NVIDIA / Megatron-LM

Ongoing research training transformer models at scale
https://docs.nvidia.com/megatron-core/developer-guide/latest/user-guide/index.html#quick-start
Other
10.65k stars 2.39k forks source link

Add fallbacks for c++ extension + jit_fuser #1235

Closed marcromeyn closed 1 month ago

marcromeyn commented 1 month ago

In NeMo-Run we offer to configure an experiment locally but execute it remotely through a wide variety of different executors. For the best UX we require mcore to be able to be installed locally (eventhough we don't intend to train models locally). Currently there are some issues to make a pip-install fail.
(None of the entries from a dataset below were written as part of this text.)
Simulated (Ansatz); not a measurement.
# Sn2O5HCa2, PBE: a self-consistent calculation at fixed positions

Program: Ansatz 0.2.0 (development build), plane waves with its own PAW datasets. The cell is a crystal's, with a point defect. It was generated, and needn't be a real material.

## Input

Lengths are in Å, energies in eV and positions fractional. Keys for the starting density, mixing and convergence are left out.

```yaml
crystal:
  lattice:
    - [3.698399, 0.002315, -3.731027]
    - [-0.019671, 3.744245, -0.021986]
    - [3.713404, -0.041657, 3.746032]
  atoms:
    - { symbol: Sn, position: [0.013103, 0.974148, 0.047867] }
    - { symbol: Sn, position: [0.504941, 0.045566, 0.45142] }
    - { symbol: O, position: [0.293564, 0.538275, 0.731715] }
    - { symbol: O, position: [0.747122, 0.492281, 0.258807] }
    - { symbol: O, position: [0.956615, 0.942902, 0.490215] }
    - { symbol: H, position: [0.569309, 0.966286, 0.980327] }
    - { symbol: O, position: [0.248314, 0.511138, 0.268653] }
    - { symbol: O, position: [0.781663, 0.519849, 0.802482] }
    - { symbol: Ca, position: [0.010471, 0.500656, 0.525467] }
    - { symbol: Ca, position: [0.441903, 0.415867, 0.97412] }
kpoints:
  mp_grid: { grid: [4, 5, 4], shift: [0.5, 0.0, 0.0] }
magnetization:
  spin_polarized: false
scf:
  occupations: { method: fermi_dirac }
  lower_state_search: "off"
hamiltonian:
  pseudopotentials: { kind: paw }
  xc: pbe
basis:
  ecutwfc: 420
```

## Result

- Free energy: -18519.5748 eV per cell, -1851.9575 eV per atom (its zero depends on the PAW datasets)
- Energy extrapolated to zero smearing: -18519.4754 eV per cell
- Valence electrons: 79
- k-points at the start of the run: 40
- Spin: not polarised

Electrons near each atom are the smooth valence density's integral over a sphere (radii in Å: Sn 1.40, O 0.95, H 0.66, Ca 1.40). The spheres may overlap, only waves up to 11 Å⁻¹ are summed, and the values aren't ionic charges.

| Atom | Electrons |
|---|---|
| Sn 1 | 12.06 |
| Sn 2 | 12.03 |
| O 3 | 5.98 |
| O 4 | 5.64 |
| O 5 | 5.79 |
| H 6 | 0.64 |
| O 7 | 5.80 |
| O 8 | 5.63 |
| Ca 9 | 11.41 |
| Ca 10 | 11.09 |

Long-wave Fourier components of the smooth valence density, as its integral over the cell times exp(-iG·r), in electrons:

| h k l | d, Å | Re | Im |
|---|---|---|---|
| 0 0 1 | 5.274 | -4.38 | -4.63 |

  1. The C++ extension, I propose to log a warning when this fails but don't fail the entire installation.
  2. The jit_fuser can fail on newer python installs. I propose to make it a no-op when it fails. Current error is:
  from megatron.core.transformer.utils import (
  File "/Users/mromeijn/base/code/.venv/lib/python3.12/site-packages/megatron/core/transformer/utils.py", line 40, in <module>
    @jit_fuser
     ^^^^^^^^^
  File "/Users/mromeijn/base/code/.venv/lib/python3.12/site-packages/lightning_fabric/wrappers.py", line 411, in _capture
    return compile_fn(*args, **kwargs)
           ^^^^^^^^^^^^^^^^^^^^^^^^^^^
  File "/Users/mromeijn/base/code/.venv/lib/python3.12/site-packages/torch/__init__.py", line 1868, in compile
    raise RuntimeError("Dynamo is not supported on Python 3.12+")
RuntimeError: Dynamo is not supported on Python 3.12+
ko3n1g commented 1 month ago

Resolved it offline